Facebook knows when you'll get divorced (even before you do)

Facebook knows when you'll get divorced (even before you do)

social network
Photo: Cameron Marlow/Facebook
The picture above depicts the shape of a random individual's Facebook network. Each dot represents a friend, and the lines connecting the dots represent mutual friendships.

Can you figure out which dot is this user's romantic partner, just by looking at the diagram? Facebook can, according to The New York Times

According to a new study by Jon Kleinberg, a computer scientist at Cornell University, and Lars Backstrom, a senior engineer at Facebook.
The study had no problem with sample size; the researchers had access to a data set of 1.3 million randomly selected Facebook users aged 20 and up, each with 50 to 2,000 friends. All of the profiles sampled listed a spouse or romantic partner in their profile. If you crunch the math, that means the study had to account for roughly 379 million nodes and 8.6 billion links.
It found that the best indicator of romantic involvement was a network measure called high dispersion, which is what happens when a couple’s mutual friends are not well connected to one another. This might go against the grain of common intuition, but what this means is that the number of mutual friends that two people share is actually a weak predictor of whether they're in a relationship.
For example, if you look at the image at the top of the page again, you'll notice that there are two large clusters of connected friends at the top and on the right side of the diagram. The one at the top represents the user's co-workers and the one at the right is the user's old college friends. The user's spouse is contained in neither cluster. Rather, (s)he can be found in the lower left section. It's the node that appears isolated, but which connects many of the more remote dots of the diagram.
“A spouse or romantic partner is a bridge between a person’s different social worlds,” explained Kleinberg.
High dispersion wasn't always able to predict a user's spouse, but it was a surprisingly accurate predictor overall. It got the prediction correct 60 percent of the time, which is an absurdly high rate if you consider the number of false possibilities. Even if a user had no more than the minimum number of 50 friends, that's still just a 1 in 50 chance of getting it right. Of course, the odds are even steeper the more friends a user has.
Perhaps the most interesting result of the study, however, was what happened when the algorithm failed to accurately predict romantic involvement. When it got it wrong, it turned out to be a predictor that the user's relationship was in trouble.

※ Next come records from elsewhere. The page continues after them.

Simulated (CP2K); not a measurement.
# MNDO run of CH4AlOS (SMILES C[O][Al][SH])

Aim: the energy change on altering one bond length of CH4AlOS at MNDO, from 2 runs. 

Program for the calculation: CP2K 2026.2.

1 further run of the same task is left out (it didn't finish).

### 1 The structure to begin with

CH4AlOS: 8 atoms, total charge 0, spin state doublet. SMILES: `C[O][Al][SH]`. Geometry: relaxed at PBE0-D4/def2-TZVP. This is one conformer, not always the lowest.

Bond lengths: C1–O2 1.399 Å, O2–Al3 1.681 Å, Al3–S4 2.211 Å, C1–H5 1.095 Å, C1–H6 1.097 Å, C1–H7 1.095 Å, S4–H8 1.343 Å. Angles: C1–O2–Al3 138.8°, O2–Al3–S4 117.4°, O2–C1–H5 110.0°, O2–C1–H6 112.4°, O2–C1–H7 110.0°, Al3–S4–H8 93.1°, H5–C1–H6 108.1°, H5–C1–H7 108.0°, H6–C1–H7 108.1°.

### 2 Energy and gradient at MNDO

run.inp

A couple in a declared relationship and without a high dispersion were 50 percent more likely to break up over the next two months than a couple with a high dispersion.

In other words, it's possible that Facebook could predict the likelihood of your marriage ending in divorce before you even know it.
What the study ultimately seems to tell us about relationships is that the best ones are those that broaden our world. The ideal partner — the one most likely to stick around, anyway — is the one that connects you with networks of people who you might not otherwise have associated with. If a prospective partner is already embedded within a large cluster of mutual friends, then maybe there's less to be gained from becoming more than friends.
“We hadn’t had this view of it before,” admitted Kleinberg.